In my last blog, I wrote about how often us humans turn to our most natural means of communication – verbal language – when trying to communicate with our dogs and how confusing that must be to our dogs at times.
I can think of a couple of examples of times when my dog, Tucker, has learned the associations between words and objects that I never intentionally taught him. For example, he knows the word “squirrel.” We have a bird feeder that is fastened with suction cups to our dining room window. Every now and then, an enterprising squirrel will figure out how to get up there, much to Tucker’s excitement. I can only assume that when this happens, we regularly say “squirrel!” in my house, because now if you say the word “squirrel” he runs to that window and looks up at the feeder.
Tucker has also learned that if I say, “Go get a toy” that I’m willing to play with him. He’ll look around the floor or run to his basket and grab a toy and bring it to me. I never explicitly trained him to do that and, truthfully, I’m not quite sure how he figured it out, but the reward he gets for performing this behavior (a game of tug or a few toss of a ball) has made it very reliable.

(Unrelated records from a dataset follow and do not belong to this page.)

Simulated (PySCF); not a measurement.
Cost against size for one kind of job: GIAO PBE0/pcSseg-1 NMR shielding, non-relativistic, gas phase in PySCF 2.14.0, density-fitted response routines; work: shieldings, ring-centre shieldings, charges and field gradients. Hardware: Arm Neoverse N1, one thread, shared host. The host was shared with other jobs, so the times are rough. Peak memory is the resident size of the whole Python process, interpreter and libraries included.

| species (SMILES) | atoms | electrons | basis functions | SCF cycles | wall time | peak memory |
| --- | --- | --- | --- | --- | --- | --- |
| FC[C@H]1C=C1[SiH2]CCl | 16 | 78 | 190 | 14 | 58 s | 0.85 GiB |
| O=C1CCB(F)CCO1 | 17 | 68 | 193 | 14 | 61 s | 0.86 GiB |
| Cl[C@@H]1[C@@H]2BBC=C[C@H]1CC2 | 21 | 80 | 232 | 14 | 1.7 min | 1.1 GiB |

Of course the classic examples are the words “walk” and “treat.” Most owners don’t explicitly set out to teach these words, but over time the dog makes the association between those words and something that they really like. Many dogs figure out that “Wanna go for a walk?” is quickly followed by getting the leash and heading out the door. How many of you have resorted to spelling out W-A-L-K in front of the dog if you aren’t planning on taking him out now? How many of you yell out “Treat!” when you really need your dog to come to you quickly?